Thriving In Smaller Markets
Managing employees in an open office or shared workspace can be incredibly challenging. In addition to the need to keep everyone on track and minimize distractions, you need to set up some ground rules for meetings and individual work time. These ground rules should help set up a respectful environment that allows everyone to remain productive. Consider the following 10 ground rules of open office etiquette.
Remember that everyone in the space has work to get done and respect that. This means that you should not start conversations while someone is busy. If you need to say something, first ask if you can interrupt.
Since everyone needs to work, avoid creating things that can lead to distractions for others in the space. This means only listen to music, videos, and podcasts with headphones; try to take phone conversations to another area; and avoid loud conversations in common areas.
If you have a meeting planned, remember that it could be distracting to others. Instead of having it in the open space, have the meeting in a designated area, like a conference room or a social area.
Unlike in a traditional office, an open office puts your desk in the line of sight of everyone else. This also means that mess on a desk can easily spill over into someone else’s work area. Keep this in mind and keep your work area tidy with your items only on your own desk.
One of the reasons for staying organized comes down to another separate ground rule, respecting other’s space. Keep your items out of their space, and do not “borrow” items from them without permission.
In addition to respecting the space of others in the office, respect their privacy. Do not peer over their shoulder to see what they are working on or intentionally eavesdrop on a short phone call or conversation.
Since everyone in an open office shares the same space, any strongscent permeates. This means that one of the ground rules for meetings is to avoid strong-smelling foods, perfumes, or lotions. It also applies to staying on top of personal grooming to avoid unwanted body odors.
There are two main reasons to stay home from an open office if you are sick. You want to avoid spreading germs, and you want to minimize distractions. No matter how hard you try, some sniffling, sneezing, and coughing will distract others. If you must come when sick, try to be respectful of others and practice good hygiene, such as sanitizing your workspace.

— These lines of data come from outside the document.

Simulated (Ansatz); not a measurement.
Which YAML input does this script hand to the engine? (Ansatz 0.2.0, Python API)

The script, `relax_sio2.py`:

People will disagree on what behavior qualifies as distracting. If someone else does something you find disrespectful or distracting, talk to them calmly and politely. If you do not feel comfortable doing so yourself, ask the manager of the space to do so. Do not leave the issue to fester. The person distracting you may not even be aware of a problem.
The previous rule goes both ways. If someone comes to you with a concern or noise complaint, work with them to come to a solution and try to manage your behavior.
There are several options for displaying the ground rules you choose for your open office etiquette. You should include them in the membership agreement, but must make clear if they are suggestions or actual rules. You will also want to post them in at least one common area within the space, with a good option being by the entrance.